With the 2018 Hyundai Sonata, the brand’s bread and butter mid-size sedan got a healthy mid-cycle refresh in styling, feature content and in powertrains to keep it fresh in the battle against heavy hitters like the Toyota Camry and Honda Accord.
Upon first glance it has a softer and less angular face with Hyundai’s new cascading grille design that looses the straight lines for a curved hourglass look. The LED daytime running lamps and LED headlamps are also all-new in their design.
At the rear are new LED taillights and a redesigned badge with an integrated trunk release button and revised chrome trims. New wheels designs are also found across the entire lineup of trim grades.
While it received a redesigned center stack with revised switchgear, a new instrument cluster and a new three spoke steering wheel the cabin of the Hyundai Sonata remains largely unchanged from the 2017 model and continues to be the most conservative in its design among peers.
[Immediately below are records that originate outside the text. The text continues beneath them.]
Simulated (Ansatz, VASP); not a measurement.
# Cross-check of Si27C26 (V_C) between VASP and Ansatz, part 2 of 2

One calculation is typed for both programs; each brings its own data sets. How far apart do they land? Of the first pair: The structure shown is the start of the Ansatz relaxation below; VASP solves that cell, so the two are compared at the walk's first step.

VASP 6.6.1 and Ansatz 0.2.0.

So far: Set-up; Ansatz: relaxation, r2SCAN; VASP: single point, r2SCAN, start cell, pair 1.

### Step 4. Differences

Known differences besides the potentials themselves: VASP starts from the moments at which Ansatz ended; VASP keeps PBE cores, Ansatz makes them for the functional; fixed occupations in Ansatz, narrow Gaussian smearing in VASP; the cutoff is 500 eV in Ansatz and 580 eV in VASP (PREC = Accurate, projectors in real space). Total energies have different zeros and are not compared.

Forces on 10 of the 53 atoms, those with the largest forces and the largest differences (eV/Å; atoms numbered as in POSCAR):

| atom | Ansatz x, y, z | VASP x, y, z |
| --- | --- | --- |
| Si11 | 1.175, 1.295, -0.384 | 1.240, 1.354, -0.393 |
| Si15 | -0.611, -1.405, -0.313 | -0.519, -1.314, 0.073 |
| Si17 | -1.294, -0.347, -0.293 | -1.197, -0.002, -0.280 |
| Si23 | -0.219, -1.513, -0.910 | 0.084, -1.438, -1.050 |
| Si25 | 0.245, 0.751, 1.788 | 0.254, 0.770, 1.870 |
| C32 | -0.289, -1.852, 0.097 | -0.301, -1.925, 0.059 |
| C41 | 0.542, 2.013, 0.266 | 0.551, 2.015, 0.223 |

Materials overall tend to be on the more downscale side of the spectrum by comparison to the newest Camry and Accord designs, with flat looking and appearing trims and lots of hard plastics where you tend to rub elbows and grab a hold.
It’s a roomy and comfortable place however and you’ll be entertained by its seven-inch color touchscreen infotainment system with both Apple CarPlay and Android Auto. It is well featured and easy enough to use with decent audio quality to boot. Menus always default to a home screen upon startup however and never stay where you left them when you exited the car, a small annoyance.
We tested a standard engined Sonata with the 2.4 liter naturally aspirated four-cylinder engine with its 185 horsepower and six-speed automatic transmission. We found the engine definitely offered adequate horsepower and was refined enough for a pleasant driving demeanor at most times.
The transmission was well behaved and offered up crisp and immediate downshifts at the mere suggestion you wanted one, which is always a good thing. The EPA rates it at 25 mpg city, 35 mpg highway and 28 mpg combined. We achieved that 28 mpg combined in our week, right on target.
Handling got an upgrade with a sportier feel in the steering by way of tweaks to the electric steering rack. This comes through mainly with on-center feel. The rear suspension also got new trailing arms and larger bushings that allow for more compliance yet sharper response at the same time.
While not a sport sedan by any measure, the Sonata offered up confident handling around the city darting as well as a stable solid character on the highway.
New driver assistance systems now standard equipment including blind spot warning with rear cross-traffic alert. The lane departure warning system and lane keeping system optioned on ours worked most of the time though the forward automatic braking tended to be a bit over-parental.
Priced at $25,710 our Hyundai Sonata tester offers up a reasonably affordable alternative to its peers in terms of standard equipment and features with the only caveat being that your overall impressions from the somewhat austere cabin reflects that savings.